The Trouble With Rights

by Martin Butler

Recently I read an article which included the idea that nature can have rights, something I have to admit I had not come across before, despite a keen awareness that nature needs protecting. I discovered that this is a well-established point of view – there is a lengthy Wikipedia page on the topic. I found this rather odd – it seemed a misplaced use of the concept of a right. But it made me reflect that in the modern world the possession of rights is one of the few ethical ideals that is taken seriously wherever you happen to be on the political spectrum, so it’s understandable why those who want to protect nature might adopt the language of rights.

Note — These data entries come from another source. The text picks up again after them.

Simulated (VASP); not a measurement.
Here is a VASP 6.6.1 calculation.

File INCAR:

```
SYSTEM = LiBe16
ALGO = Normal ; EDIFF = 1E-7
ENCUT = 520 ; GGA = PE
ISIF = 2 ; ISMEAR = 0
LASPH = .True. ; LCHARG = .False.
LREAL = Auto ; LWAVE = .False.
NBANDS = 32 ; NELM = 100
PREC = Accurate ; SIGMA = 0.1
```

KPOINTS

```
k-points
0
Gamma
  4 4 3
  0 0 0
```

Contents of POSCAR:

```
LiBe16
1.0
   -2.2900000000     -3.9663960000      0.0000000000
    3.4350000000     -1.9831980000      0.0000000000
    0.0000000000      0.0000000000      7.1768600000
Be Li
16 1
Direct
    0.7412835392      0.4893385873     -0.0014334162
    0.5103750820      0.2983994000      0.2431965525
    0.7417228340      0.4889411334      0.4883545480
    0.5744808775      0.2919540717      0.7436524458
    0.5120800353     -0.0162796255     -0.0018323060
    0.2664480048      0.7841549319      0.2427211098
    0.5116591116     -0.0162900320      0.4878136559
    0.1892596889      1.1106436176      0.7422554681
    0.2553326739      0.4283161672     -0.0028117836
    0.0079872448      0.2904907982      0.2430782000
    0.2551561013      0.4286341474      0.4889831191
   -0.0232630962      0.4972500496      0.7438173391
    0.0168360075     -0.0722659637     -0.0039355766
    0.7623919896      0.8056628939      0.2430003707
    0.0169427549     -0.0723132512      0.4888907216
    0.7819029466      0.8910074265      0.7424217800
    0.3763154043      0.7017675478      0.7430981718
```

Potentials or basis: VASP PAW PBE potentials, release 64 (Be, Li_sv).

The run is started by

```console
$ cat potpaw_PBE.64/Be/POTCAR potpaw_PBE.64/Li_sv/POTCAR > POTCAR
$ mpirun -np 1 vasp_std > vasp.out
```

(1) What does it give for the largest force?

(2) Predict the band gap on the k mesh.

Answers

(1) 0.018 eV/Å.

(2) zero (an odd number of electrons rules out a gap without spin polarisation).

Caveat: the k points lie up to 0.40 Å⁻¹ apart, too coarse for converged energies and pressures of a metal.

From the right to bear arms to transgender rights, rights matter across the board, having an authority that religious commandments, the claims of ‘social justice’, and other varieties of moral prescription seem to lack. The idea that we have rights is an unquestioned certainty, but rights are also often a source of considerable conflict in the modern world. Which rights do we actually possess? Do animals have rights? How can conflicting rights, which are presented as fixed, be reconciled? Do some rights automatically trump other rights? If so, how could a hierarchy of rights be devised? The language of rights, it seems, very quickly leads to dogmatism and impasse. Jeremy Bentham certainly had no time for rights:

Natural rights is simply nonsense: natural and imprescriptible rights, rhetorical nonsense – nonsense on stilts.[1]

He wrote this in an essay entitled “Anarchical Fallacies; being an examination of the Declaration of Rights issued during the French Revolution”(1796). Interestingly, Bentham’s arguments have something in common with Karl Marx’s and Edmund Burke’s critiques of rights – and these two philosophers are at opposite ends of the political divide.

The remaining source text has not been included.